The Blank Generation
Issue #40
Rhizome’s Lauren Cornell on curating the now
By Alysse Dalessandro
Published: June 1st, 2009 | 12:00pm
Many talented emerging artists never receive recognition, and if you happen to be a young artist working in the niche realm of Internet Art, getting noticed can be damn near impossible. Lauren Cornell, the 31-year-old Executive Director of Rhizome and Adjunct Curator at NYC’s New Museum, is working to change that.
VZ: What is Rhizome?
LC: We support artists working at the furthest reaches of technological experimentation as well as those responding to the broader aesthetic and political implications of new tools and media.
VZ: How would you define Internet Art?
LC: When Rhizome was founded in 1996, Net Art was understood to be art that was online or reliant on a network. Now, 13 years later, we classify it as work that is based on the Internet … work that is made for the Web; or work that that carries the logic and aesthetics of the Internet into other forms.
VZ: What is the challenge in working with new media?
LC: It is an emerging field so it is not widely understood. As [Executive] Director, my goal is always one of education: telling people about this art form, getting people excited about it, and making them understand that it’s only going to grow in importance.

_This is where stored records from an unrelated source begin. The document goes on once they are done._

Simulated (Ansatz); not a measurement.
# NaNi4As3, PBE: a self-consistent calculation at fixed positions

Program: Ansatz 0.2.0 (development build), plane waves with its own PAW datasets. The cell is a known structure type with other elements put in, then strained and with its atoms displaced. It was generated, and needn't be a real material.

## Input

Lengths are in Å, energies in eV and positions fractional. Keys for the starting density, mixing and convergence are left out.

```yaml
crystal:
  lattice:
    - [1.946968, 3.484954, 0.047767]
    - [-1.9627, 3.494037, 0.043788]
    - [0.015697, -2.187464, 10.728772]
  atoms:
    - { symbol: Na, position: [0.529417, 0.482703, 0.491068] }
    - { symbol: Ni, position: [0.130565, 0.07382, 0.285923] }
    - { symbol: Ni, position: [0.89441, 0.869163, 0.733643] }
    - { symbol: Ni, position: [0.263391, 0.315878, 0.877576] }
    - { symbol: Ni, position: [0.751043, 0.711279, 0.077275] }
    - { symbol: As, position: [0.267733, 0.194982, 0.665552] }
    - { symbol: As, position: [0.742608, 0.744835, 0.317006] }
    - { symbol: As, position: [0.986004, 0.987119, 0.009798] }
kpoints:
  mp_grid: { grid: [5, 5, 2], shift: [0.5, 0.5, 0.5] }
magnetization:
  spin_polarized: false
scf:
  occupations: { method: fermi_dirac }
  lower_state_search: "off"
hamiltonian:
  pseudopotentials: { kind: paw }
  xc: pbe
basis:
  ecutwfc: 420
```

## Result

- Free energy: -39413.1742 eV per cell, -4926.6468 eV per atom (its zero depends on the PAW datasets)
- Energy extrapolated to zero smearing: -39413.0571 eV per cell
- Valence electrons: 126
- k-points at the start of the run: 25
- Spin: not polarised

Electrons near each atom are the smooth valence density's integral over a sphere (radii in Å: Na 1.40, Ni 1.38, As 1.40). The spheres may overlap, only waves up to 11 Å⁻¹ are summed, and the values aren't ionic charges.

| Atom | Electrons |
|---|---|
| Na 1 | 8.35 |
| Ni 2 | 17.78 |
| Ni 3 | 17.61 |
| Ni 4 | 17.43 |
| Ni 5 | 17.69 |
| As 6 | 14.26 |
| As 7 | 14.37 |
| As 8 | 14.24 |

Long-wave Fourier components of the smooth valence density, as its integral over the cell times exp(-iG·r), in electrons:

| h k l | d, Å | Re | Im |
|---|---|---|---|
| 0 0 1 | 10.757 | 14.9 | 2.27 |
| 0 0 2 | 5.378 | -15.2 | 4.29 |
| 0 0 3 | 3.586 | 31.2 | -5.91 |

VZ: The New Museum has a current exhibition called The Generational: Younger than Jesus that you worked on. Why do you think it’s important to showcase this new generation of artists?
LC: The [exhibit] was conceived to explore the notion of generations in art, and how belonging to the same age group can play out across culture, geography, and other variables. With 50 artists from all over the world, the show presents a complex picture of a generation with a multitude of ideas.